The Living Theatre of Identity Politics
At first glance the makeshift platform and the concomitant atmosphere in the heart of the workers' living quarters (BIT chawl) in Mazgaon, Mumbai appears just like the venue of an organized rally than a stage that is in waiting to rock the audience. Taken at face value, the first view of things as they were on 10th January 2007 would amount to a political protest leveraged by the scheduled castes of India who proudly and verily call themselves the Dalits. Their history is as old as the history of India and their pernicious conditions need no retelling.

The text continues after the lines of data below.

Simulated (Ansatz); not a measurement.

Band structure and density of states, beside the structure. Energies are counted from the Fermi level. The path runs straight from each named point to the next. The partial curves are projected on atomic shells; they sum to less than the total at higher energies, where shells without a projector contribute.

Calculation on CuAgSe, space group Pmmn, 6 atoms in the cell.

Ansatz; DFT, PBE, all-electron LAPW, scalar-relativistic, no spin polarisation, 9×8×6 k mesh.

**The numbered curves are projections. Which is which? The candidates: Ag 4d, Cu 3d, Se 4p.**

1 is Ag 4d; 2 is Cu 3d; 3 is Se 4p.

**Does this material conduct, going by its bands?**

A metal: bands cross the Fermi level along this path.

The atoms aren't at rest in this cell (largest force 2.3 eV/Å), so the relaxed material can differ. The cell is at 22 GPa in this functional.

Despite the mire of controversies and complexities that engulfs their status as the rightful citizens of India, there is no doubt that their voice and stance is more often than not taken as political tokenism, a dull headache that is best ignored or temporarily attended to. More grievous is the utter lack of empathy by large sections of the Indian polity towards their situation. Atrocities continue to be inflicted upon them in varying degrees and yet the popular opinion is largely restricted to issues such as the percentage of reservations that these underprivileged people have lobbied for or to their close association with Naxalities.
Victims of the Hindu caste system, which continues to blight the social fabric of the country, the Dalits are not wrong in voicing their misgivings with the dominant culture and politics of the privileged, most of whom belong to the upper castes. The caste system is one of the greatest impediments in the functioning of India's democracy and in many a way it is this ingrained social inequality that has given currency to sectarian and identity politics in the country.